The Torygraph has a story about the proposed childrens’ database:
Government surveillance of all children, including information on whether they eat five portions of fruit and vegetables a day, will be condemned tomorrow as a Big Brother system.
Quite rightly condemned too. As pointed out:
Experts say it is the biggest state intrusion in history into the role of parents.
All of this is the outcome of the tragedy of Victoria Climbié’s death in 2000. That sorry little episode was due to catastrophic failings in the social services department. Indeed, it was systemic and widespread incompetence that allowed her to slip through the net. What we are now facing, though, is a disproportionate response. Rather than sort out the underlying causes of this child’s tragic death, government does what seems to be its usual response when faced with something it cannot fully comprehend (its own utter inability to manage the proverbial newts’ tea party) – create a database.
Changes being introduced since Victoria Climbié’s death from abuse include a £224 million database tracking all 12 million children in England and Wales from birth. The Government expects the programme to be operating within two years.
That’s right, rather than deal with underlying causes enabling social services to accurately recognise and deal with real cases of abuse, they want to intrude into every child’s life; all 12 million of them. After all, they are all at risk, aren’t they? Especially those who have independent thinking parents who don’t fit neatly into their state designed pigeonhole…
You think I’m joking? I jest not.
Doctors, schools and the police will have to alert the database to a wide range of “concerns”. Two warning flags on a child’s record could start an investigation.
There will also be a system of targets and performance indicators for children’s development. Children’s services have been told to work together to make sure that targets are met.
If your child doesn’t meet its targets, well, that’s abuse, isn’t it? What sort of targets are we talking about here? Dr Munro of the LSE injects a warning note:
Dr Eileen Munro, of the LSE, said that if a child caused concern by failing to make progress towards state targets, detailed information would be gathered. That would include subjective judgments such as “Is the parent providing a positive role model?”, as well as sensitive information such as a parent’s mental health.

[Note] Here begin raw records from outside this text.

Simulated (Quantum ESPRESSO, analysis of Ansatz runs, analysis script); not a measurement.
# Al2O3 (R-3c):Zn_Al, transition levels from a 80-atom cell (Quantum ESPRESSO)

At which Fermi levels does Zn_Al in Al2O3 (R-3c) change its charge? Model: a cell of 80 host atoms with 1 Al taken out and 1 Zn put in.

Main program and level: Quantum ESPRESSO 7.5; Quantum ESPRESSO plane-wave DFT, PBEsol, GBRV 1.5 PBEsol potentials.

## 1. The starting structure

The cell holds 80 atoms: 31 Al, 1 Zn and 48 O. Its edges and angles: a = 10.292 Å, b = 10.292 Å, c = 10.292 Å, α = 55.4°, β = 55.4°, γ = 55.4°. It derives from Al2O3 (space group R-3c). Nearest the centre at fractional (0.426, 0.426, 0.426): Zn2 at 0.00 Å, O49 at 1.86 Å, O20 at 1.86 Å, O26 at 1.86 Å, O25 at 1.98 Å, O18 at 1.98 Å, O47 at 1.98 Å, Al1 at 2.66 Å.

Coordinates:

“They include consuming five portions of fruit and veg a day, which I am baffled how they will measure,” she said. “The country is moving from ‘parents are free to bring children up as they think best as long as they are not abusive or neglectful’ to a more coercive ‘parents must bring children up to conform to the state’s views of what is best’.”
Parents’ ideas about suitable diet or what sort of role model they wish to provide will be subject to the scrutiny of the state and the state, not parents will judge what is a suitable role model. What about kids like my nephew who wouldn’t eat anything that was green even if you tried to smother it with ketchup? And what do they mean by role models? Makes you wonder, doesn’t it? Any idea that parents are responsible for the upbringing of their children is cast asunder by our masters in Whitehall. Is this, perhaps, why?
“When an opponent declares, ‘I will not come over to your side,’ I calmly say, ‘Your child belongs to us already… What are you? You will pass on. Your descendants, however, now stand in the new camp. In a short time they will know nothing else but this new community.’”
Adolf Hitler
The state knows best and you’d better start getting used to the idea. That’s if they can get the damn thing working, of course. Personally, I’m rather glad I’m not a parent.
The problem with the Victoria Climbie case was not that Social services etc did not know she was at risk; it was that they did not do enough about it.
Surely, therefore, a more appropriate reaction would be to send something (perhaps even some of that £224 million) on adequate resources of adequate competence.
Instead, a lot of money is to be spent looking for children at risk where there are, very likely, few to be found (and certainly no more than average).
This actually indicates a level of competence, in the senior management of the Government, no better than that found gathered around the sad corpse of that little girl.